I'm working on a back-ported dm-cache version for kernel 2.6.32-431.29.2 (the CentOS 6 patched one) and I'm trying to solve a corruption bug apparently introduced during the back-port. I can consistently reproduce it by simply mounting an ext4 file-system that contains some data and running stat(1) against a specific directory. stat(1) fails with "Input/output error" and dmesg says:"EXT4-fs error (device dm-8): ext4_lookup: deleted inode referenced: 29". The file-system is mounted with options "data="" in order to minimise noise.
Since I'm using the pass-through mode, my theory is that dm-cache:
(1) forwards the bio to the wrong device, and/or
(2) forwards the bio to the wrong location of the device (e,g, bio length and/or offset are wrong), and/or
(3) copies the wrong piece of data from a forwarded bio to the original bio, assuming it copies data in the first place (I don't know much about the device mapper at this point).

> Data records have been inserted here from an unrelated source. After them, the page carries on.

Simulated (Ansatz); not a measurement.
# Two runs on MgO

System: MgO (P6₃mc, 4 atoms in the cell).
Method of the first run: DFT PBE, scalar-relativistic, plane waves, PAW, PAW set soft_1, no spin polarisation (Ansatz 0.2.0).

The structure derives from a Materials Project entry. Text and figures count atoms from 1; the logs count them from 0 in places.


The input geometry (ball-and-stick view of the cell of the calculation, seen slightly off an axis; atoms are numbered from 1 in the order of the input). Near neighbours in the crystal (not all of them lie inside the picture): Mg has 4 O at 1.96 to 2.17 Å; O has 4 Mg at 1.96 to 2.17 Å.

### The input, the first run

I tried to confirm which of the above 3 could be happening by checking which bio goes where using btrace(8). Specifically, I ran btrace(8) against the cache target, the HDD, the SSD data and metadata devices (4 traces in total). I observed that no bios go to the SSD data and metadata devices, so this rules out (1). I also observed that read-ahead requests issued to the cache target don't get forwarded to the HDD. I don't know whether or not this can be a problem in the first place (can read-ahead bios be ignored?), let alone identifying this being the problem, but I think it's worth it ensuring that it really doesn't cause any problems.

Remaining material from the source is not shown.